The Classical Torso in 1980
(poetry) Pulp Press Book Publishers. l988.
Vancouver. 62 pages
ISBN No. 0-88978-200-8
Many of the poems appearing in “The Classical Torso in 1980” formed the graduate studies thesis for an M.F.A. in Creative Writing at the University of British Columbia. The book’s title is taken from a visual art exhibit by Canadian sculptor, Susan Beniston, presented at the Burnaby Art Gallery in winter 1980.
“…So it is only with herself alone
That she speaks. And as a cup fills itself in the stream
It seems to her, that the language breaks.”
Rainer Maria Rilke
from Sonnets To Orpheus II, XV – translated by Karl Siegler
on The Classical Torso in 1980
“In her poetry of moons and tides, of shadows and lights, Diana Hayes walks softly in order to hear `the small sighing of the figures/when they discover a perfect quiescence…’ In these delicate and meditative poems the reader encounters not only the appalling significance of `The Classical Torso in l980′ but also the promise of a garden where there is bread.

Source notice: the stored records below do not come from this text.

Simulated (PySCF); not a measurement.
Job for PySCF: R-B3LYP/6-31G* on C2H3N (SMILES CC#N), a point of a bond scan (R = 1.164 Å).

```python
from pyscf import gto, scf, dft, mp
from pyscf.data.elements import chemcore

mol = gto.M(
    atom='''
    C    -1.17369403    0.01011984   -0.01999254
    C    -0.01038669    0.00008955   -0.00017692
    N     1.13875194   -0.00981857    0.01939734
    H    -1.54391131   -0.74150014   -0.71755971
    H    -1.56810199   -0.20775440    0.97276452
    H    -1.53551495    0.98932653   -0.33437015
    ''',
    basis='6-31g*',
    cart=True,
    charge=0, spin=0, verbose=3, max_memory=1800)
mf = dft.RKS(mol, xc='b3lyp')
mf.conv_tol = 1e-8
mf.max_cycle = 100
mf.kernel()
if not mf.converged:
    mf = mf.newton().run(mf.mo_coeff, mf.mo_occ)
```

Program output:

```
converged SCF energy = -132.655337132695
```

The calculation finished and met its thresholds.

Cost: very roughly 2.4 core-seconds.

“`It is the moon’s work that brings us here,’ she says, and here is not only her island home with its water music, but also a psychic space – no paradise – where, to quote her again, `I fix my mind on repair.’ These poems, then, are about salvaging and salvation and are themselves a part of that process.”
– PHYLLIS WEBB
“Lucid, deft, disciplined, and deeply moving, these poems have a vivid strength that is truly astonishing. Diana Hayes, in the eight years since her last collection, has perfected her voice, and, like all poets who do not merely report and comment, but who seek and find, she tells us `what we know ourselves, listening/to the still voices at day’s rest.’
“This is a wonderful book.”
– ROBIN SKELTON
“These are extremely skillful meditative poems emerging from the movement of thought between the serenities of the writer’s coastal environment and her haunted psychic landscape. It is a book that offers itself for repeated reading and deeper understanding.”